The talk show host came under fire on social media over the weekend after NFL footage showed her sitting next to the former president in a box suite at the game.
Ellen DeGeneres hears your criticism of her attending a Dallas Cowboys game alongside former president George W. Bush, but she isn't here for it.
The talk show host addressed the weekend controversy on her show with a pretty simple message for all those critical of her spending time with a Republican who has very different views on so many political and social issues than her: "When I say 'be kind to one another,' I don't mean only the people that think the same way that you do. I mean be kind to everyone, doesn't matter."
Ellen came under fire on social media after the television cameras panned to her enjoying the game from box seats. She was seated next to her wife Portia de Rossi on one side and the former president and first lady Laura Bush on the other. And, the gall of this, both her and George appeared to be smiling in the footage captured.
"A lot of people were mad and they did what people do when they're mad: they tweet," Ellen said. But she didn't single out any of those tweets, instead choosing to share one that reads, "Ellen and George Bush together makes me have faith in America again."
"Exactly!" Ellen intoned. "Here's the thing. I'm friends with George Bush. In fact, I'm friends with a lot of people who don't share the same beliefs that I have. We're all different and I think that we've forgotten that that's okay that we're all different."
She also broke down how she came to find herself sharing a box seat with the president, and it was simply because she was invited by Charlotte Jones, the daughter of Cowboys owner Jerry Jones.
"When we were invited, I was aware that I was going to be surrounded by people with very different opinions and beliefs," Ellen said. "And I'm not talking about politics. I was rooting for the Packers and get this, everybody in the Cowboys suite was rooting for the Cowboys. So I had to hide my cheese hat in Portia's purse."
She cracked jokes throughout her monologue about the incident and unexpected fallout, but like some of the best standups, Ellen was saying something very important throughout. We seem to have lost the idea that we are all one nation, and we are allowed to disagree and still coexist with mutual respect and love.

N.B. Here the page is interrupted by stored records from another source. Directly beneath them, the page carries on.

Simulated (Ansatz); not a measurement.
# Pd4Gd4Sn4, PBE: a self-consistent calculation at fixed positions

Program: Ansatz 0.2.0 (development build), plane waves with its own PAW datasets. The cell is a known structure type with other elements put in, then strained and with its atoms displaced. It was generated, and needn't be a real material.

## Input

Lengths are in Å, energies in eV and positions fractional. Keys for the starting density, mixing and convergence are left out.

"Just because I don't agree with someone on everything, doesn't mean that I'm not gonna be friends with them," Ellen implored.
After all, it's through friendship and mutual respect that we can have healthy conversations about our differences and maybe, just maybe, through those kinds of dialogues, actually affect change.
The current model of putting everyone who disagrees with you into an enemy camp and only communicating with them by shouting at them certainly isn't doing much good. It's hard to hear in an echo chamber and it's even harder to listen when you're yelling.
So that person who saw the pairing of Ellen and George sharing a laugh as restoring her faith in America, that's because they can see and appreciate the value of being able to interact with and communicate with people who share different views. Only through communication and compromise can anything of real value get accomplished.
And if Ellen has anything to say about it, that will be "people who are already playing Christmas music."
"I mean seriously, there's no excuse for that," she argued, before quickly adding, "But I'm kind to them!"